Matter of Katie R. v Peter Q. |
2022 NY Slip Op 04339 [207 AD3d 844] [207 AD3d 844] |
July 7, 2022 |
Appellate Division, Third Department |
Published by New York State Law Reporting Bureau pursuant to Judiciary Law § 431. |
In the Matter of Katie R., Appellant, v Peter Q., Respondent. (And Another Related Proceeding.) |
Cliff Gordon, Monticello, for appellant.
Marcia Heller, Rock Hill, attorney for the child.
McShan, J. Appeal from an order of the Family Court of Sullivan County (Meddaugh, J.), entered June 7, 2021, which, among other things, dismissed petitioner's application, in a proceeding pursuant to Family Ct Act article 6, to modify a prior order of custody and visitation.
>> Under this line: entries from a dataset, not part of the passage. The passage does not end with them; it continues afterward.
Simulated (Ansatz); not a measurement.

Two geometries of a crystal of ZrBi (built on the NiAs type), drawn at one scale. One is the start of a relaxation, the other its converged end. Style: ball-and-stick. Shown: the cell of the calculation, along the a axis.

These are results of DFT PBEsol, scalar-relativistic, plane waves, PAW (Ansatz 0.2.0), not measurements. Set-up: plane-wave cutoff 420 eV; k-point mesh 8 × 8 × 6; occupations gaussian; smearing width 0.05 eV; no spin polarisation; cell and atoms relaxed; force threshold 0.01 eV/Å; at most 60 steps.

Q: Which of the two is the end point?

Petitioner (hereinafter the mother) and respondent (hereinafter the father) are the parents of the subject child (born in 2014). A 2015 order of custody and visitation awarded joint legal custody of the child to the parties, primary physical custody of the child to the mother, and parenting time to the father on alternating weekends and each week from Thursday at 9:00 a.m. to Saturday at 6:00 p.m. In September 2020, the mother commenced a modification proceeding to reduce the father's weekly parenting time to one night for dinner each week, leaving the other aspects of the 2015 order intact. To justify the reduction, the mother alleged that, for over a year, the father had failed to comply with the 2015 order and that the father's parenting time interfered with the child's school schedule.[FN1] Two months later, the father commenced a proceeding to modify the 2015 order by changing his weekly pick-up time to either Wednesday at 6:00 p.m. or Thursday at 8:30 a.m. so that the child could begin school at 9:00 a.m. each Thursday.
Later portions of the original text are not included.